# Verkle Trees - Proof creation/verification notes
*Update (2023-11-28): this document was created ~2023-05 -- all the ideas are still relevant. I've also worked on a parallelized version in the Go library that you might also find interesting [here](https://github.com/crate-crypto/go-ipa/pull/63).*
This document contains notes about implementation optimizations for Verkle Tree proof generation and verification.

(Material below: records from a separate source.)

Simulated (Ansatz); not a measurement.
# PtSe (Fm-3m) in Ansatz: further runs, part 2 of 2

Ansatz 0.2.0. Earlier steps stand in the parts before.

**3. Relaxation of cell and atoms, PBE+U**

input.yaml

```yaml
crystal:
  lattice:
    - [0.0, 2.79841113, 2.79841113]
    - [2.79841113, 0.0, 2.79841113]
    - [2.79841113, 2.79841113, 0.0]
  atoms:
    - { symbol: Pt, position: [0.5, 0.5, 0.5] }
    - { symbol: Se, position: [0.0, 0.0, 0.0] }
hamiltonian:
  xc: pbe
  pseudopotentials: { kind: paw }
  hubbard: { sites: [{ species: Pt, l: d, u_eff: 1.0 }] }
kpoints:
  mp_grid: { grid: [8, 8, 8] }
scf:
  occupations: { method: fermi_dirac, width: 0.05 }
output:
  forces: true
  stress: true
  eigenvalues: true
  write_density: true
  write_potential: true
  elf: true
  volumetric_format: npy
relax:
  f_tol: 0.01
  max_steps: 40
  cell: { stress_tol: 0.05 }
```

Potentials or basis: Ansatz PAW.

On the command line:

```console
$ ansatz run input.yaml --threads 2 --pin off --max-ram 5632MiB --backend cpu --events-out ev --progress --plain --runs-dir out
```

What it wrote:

Some of these optimizations are present [in the spec implementation](https://github.com/crate-crypto/verkle-trie-ref), while others aren't since the spec code is meant to optimize to be understandable. We list them here and provide links to the reference implementation and other documents with explanations (if available).
## Proof generation
- Preprocessing
- Collecting polynomials in eval form involves doing `toFr` at each relevant internal node to prove, which means doing inversions.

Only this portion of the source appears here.